The South Korean government is consulting on plans to regulate overseas remittances and banks with ties to crypto exchanges over concerns money is flowing abroad from the country in crypto purchases.

Per Maeil Kyungjae, it appears that some South Korea-based investors are attempting to exploit the kimchi premium by transferring fiat abroad to buy crypto from over-the-counter sellers in China and elsewhere. These same traders then sell their tokens on domestic marketplaces.

According to Scolkg data, the kimchi premium was wavering around the 15%-17% mark on Monday, with a price gap of around USD 9,500 per bitcoin (BTC) between Binance’s global platform and the market-leading domestic exchange Upbit.

But Seoul is keen to stamp out this phenomenon post haste, although Maeil Kyungjae quoted experts as stating that the government was attempting to “shut the gate after the horse has bolted.”

A number of South Korean media outlets claimed that domestic traders have found no shortage of Chinese or China-based BTC vendors happy to trade their tokens with South Korean traders in search of a ready supply of the token. Some, it appears, are keener to HODL newly acquired tokens, but would rather not pay the going rate on domestic exchanges.

The media outlets reported that the regulatory Financial Supervisory Service is currently “reviewing a plan to formulate guidelines” for overseas remittances involving crytoassets, and is “in consultation” with a number of government ministries, including the Ministry of Economy and Finance. The regulator has also “gathered the heads of the foreign exchange departments of commercial banks” in a bid to gain consensus on guidelines.

The guidelines will likely see banks cooperate with the regulator much as they do on anti-money laundering (AML) matters. Banks will be told to flag or halt overseas remittance requests they believe appear suspicious. These would likely include, the reports’ authors noted, sudden requests for large sums to be remitted abroad from customers with no prior history of making overseas remittances, or unexplained remittances made to non-Koreans based overseas.

Banks, however, seem none too impressed with the latest development, with many already stating that they are in a state of “confusion” over their crypto-related responsibilities. Banks have been told that they are responsible for deciding whether or not to accept domestic crypto exchanges as partners after Seoul last month introduced legal requirements forcing all exchange customers to use real name-authenticated bank accounts.

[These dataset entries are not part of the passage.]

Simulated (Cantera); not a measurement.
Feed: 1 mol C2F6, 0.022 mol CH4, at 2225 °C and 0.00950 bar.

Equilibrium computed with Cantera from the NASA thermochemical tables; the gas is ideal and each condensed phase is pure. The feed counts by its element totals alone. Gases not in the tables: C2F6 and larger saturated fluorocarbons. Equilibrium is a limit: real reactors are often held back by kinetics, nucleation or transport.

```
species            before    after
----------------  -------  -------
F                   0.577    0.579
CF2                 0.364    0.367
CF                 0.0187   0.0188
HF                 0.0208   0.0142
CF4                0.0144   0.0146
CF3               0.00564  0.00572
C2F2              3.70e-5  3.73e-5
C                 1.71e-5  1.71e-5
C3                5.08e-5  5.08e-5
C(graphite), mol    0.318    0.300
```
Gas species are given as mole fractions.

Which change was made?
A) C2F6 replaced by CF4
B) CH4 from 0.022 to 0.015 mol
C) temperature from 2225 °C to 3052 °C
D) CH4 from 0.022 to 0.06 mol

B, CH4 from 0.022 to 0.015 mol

Commercial banks stated that they were wary this would all mean that the buck would ultimately stop with them in the case of AML violations.

An unnamed official at a major commercial bank told Maeil Kyungjae that there was no solid legal footing for what banks were being asked to do, adding,

“The Ministry of Finance, the (regulatory) Financial Services Commission, and the Financial Supervisory Service have shown an ambiguous attitude [toward] the cryptocurrency sector.”

And the same media outlet reported that previous attempts to regulate cryptoasset-related overseas remittances had caused pandemonium at banks.

Moves to limit overseas transactions had led to “remittances being turned down without specific grounds,” leading to a “surge” in customer complaints and “confusion at counters.”